The homework for the third week of the Econ MOOC I am taking via Coursera was to argue that an increase in the minimum wage could lead to a lower unemployment rate. I gave two answers. Here’s one:
President Obama recently proposed that the US Congress raise the minimum wage to $9/hr from its current level of $7.25/hr. Republican Speaker of the House John Boehner says that raising the price floor on labor will destroy jobs. He’s wrong. I think.
Low-wage workers tend to spend their paychecks quickly, and they spend a large portion of their wages on food and other day-to-day essentials. Walmart is busy in the hours after paychecks get direct-deposited into bank accounts. If those paychecks get a little bigger, then Walmart–which is both the country’s largest employer and a company that pays only a little more than minimum wage–will see greater demand for its products. If retailers like Walmart are doing more business, then they will hire more workers, decreasing unemployment.
In Prof. Vazquez-Cognet’s lectures, he demonstrated that raising the price floor for labor would increase the supply of labor while decreasing demand, thereby increasing unemployment and reducing total surplus. But there is no evidence that the current minimum wage is the equilibrium price for low-skilled labor. In fact, because so few workers actually earn the minimum wage (in 2011, about 5% of those workers who are paid by the hour), there is good evidence that it is below the actual equilibrium point. The percentage of workers earning the federal minimum wage has declined considerably over the past few decades, from 15% in the high-unemployment years of the early 1980s, to a low of 2% in 2006.
If the equilibrium point is the “going rate” for labor, then the equilibrium is almost certainly higher than $7.25/hr. And if that’s true, then raising the minimum wage will increase the total social surplus in dollar terms (even though it may decrease the surplus that some employers gain from their workers’ labor).

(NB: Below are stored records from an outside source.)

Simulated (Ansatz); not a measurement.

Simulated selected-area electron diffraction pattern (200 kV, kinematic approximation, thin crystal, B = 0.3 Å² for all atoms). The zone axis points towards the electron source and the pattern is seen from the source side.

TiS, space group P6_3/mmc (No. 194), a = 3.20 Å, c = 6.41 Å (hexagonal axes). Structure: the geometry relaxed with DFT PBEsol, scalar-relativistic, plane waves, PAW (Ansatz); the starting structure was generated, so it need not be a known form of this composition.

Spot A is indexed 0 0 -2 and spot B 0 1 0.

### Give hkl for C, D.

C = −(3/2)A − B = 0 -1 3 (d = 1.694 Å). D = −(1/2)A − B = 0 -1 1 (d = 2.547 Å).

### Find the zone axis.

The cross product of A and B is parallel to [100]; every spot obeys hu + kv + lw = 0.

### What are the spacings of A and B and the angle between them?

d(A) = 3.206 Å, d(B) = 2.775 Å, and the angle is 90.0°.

That’s the best argument I can muster, but to be honest, even I’m not completely convinced that raising the minimum wage will decrease unemployment.
I am, however, convinced that raising the minimum wage will improve the American economy and society. It will even increase the government’s tax revenue while decreasing its payouts to poverty-relief programs, helping to reduce the federal deficit.
Pres. Obama framed his argument for raising the minimum wage in moral terms: “a family with two kids that earns the minimum wage still lives below the poverty line. That’s wrong.” It’s hard to quantify the social utility of justice, but Pres. Obama thinks that we will have a better society if fewer working people are in poverty. I think he’s right. Raising the minimum wage to $9 will do a little bit to narrow the huge, and growing, earnings gap between the bottom 10% of earners and the median earner, not to mention the gap between the bottom 10% and the top 10%. Without broadly shared prosperity, we cannot call ourselves a good society.
Finally, even though Republicans like John Boehner oppose a higher price floor for labor, the increase could end up giving him his party’s greatest wish: greater federal revenue without tax increases, coupled with a reduction in federal aid programs.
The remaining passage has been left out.